In addition, compare MRSVR-MFO-ELM with WT-MFO-ELM to further verify the excellence of MRSVR over WT. It can be seen that there was an improvement for MRSVR-MFO-ELM relative to WT-MFO-ELM, wherein MAE, MAPE, RMSE were decreased by 0.388657, 0.01995, 0.024736, respectively, and

R^{2}

was increased by 0.04406. It conveys the excellence of MRSVD to WT, which may result from the number of WT decomposition layers being limited, while MRSVD is not limited by the number of decomposition layers, and multi-level multi-resolution decomposition of the original signal can be performed.
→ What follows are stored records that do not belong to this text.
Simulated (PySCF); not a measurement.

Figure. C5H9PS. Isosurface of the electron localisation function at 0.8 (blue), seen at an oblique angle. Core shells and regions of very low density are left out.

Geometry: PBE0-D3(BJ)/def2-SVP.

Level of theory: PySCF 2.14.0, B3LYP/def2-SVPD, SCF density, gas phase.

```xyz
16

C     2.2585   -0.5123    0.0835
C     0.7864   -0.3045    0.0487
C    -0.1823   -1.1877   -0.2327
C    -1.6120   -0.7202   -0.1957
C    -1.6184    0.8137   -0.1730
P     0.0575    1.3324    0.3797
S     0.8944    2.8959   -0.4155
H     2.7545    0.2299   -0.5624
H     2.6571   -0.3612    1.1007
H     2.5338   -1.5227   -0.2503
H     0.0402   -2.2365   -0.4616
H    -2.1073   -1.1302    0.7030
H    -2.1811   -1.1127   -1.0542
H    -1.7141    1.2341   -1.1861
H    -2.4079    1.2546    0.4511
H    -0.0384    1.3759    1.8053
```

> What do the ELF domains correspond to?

4.2. Case Studies of China Carbon Price

4.2.1. Data

In October 2011, the National Development and Reform Commission (NDRC) approved seven pilot projects in Beijing, Shanghai, Tianjin, Hubei, Chongqing, Guangdong, and Shenzhen to conduct carbon trading. On 19 December 2017, with the approval of the State Council, the NDRC issued the National Carbon Emissions Trading Market Construction Plan (Power Generation Industry), marking the completion of the overall design of China’s carbon emission trading system and its official launch. This will be the largest system of carbon trading, involving about 1700 power generation companies, with a total carbon emission exceeding 3 billion tons. Therefore, research on China’s carbon market is very important. Because the national unified carbon emission trading data are still incomplete, this paper chose the daily trading price of the Hubei carbon market as a case study, which was considered to be more typical to certify the capability and excellence of the model [44]. Data from 4 January 2016 to 19 April 2019 come from the China Carbon Trading website [45]. Figure 14 shows the daily carbon price curve for the regional carbon market pilot in Hubei Province, China, in Yuan/ton, indicating carbon prices’ highly uncertainty, nonlinearity, dynamic, and complex.

4.2.2. Input Selection

1. External Factor Selection

This article still uses the CSX coal future price (coal price), crude oil future price (oil price), and natural gas future price (gas price) as the external factors affecting the Hubei carbon Price, and uses the Shanghai composite index (SCI) to replace Euro Stoxx 50. SCI data from 4 January 2016 to 19 April 2019was obtained from Investing.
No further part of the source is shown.